While the fries are baking, thinly slice the red onion. In a large frying pan, heat a drizzle of olive oil over a medium heat. Add the onion and cook, stirring often, until softened, 5-6 minutes. Add the balsamic vinegar, water (for the onion) and brown sugar and mix well. Cook until dark and sticky, 3-5 minutes. Transfer to a small bowl.


In a large bowl, combine the beef mince, garlic & herb seasoning, grated Parmesan cheese, fine breadcrumbs and eggs. Using damp hands, form heaped spoonfuls of the mixture into balls, then flatten to make 2cm-thick rissoles and set aside on a plate. You should get about 18-20 rissoles.

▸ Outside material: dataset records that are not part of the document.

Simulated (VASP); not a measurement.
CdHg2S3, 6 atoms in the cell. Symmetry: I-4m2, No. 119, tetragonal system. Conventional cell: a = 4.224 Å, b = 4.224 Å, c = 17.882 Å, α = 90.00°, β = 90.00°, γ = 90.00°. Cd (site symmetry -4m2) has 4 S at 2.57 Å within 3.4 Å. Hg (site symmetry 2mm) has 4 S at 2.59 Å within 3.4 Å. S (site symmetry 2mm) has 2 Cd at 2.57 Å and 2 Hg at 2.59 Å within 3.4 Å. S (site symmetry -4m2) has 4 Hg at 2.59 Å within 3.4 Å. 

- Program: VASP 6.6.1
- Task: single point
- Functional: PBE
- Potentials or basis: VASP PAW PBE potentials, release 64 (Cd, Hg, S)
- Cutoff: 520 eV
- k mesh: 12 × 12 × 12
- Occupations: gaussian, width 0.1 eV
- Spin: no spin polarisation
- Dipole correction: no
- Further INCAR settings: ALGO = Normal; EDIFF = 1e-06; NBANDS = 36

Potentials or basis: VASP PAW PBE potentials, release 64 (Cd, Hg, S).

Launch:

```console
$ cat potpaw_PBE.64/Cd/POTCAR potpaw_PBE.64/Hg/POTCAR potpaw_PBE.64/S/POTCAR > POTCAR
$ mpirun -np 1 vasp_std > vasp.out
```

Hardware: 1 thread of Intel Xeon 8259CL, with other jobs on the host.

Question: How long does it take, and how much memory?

Wash the frying pan and return to a medium-high heat with a drizzle of olive oil. Working in batches, add the beef rissoles and cook until browned and cooked through, 4-5 minutes each side. Set aside on a plate and cover to keep warm. Repeat with the remaining rissoles.


While the rissoles are cooking, thinly slice the cucumber into half-moons. Roughly chop the tomato. In a medium bowl, add the mixed salad leaves, cucumber and tomato. Just before serving, add the Italian dressing and toss to coat. Season to taste with salt and pepper. In a small bowl, combine the garlic aioli and water (for the aioli).


Divide the fries, salad and garlic, herb and Parmesan beef rissoles between plates. Serve with the garlic aioli and caramelised onion.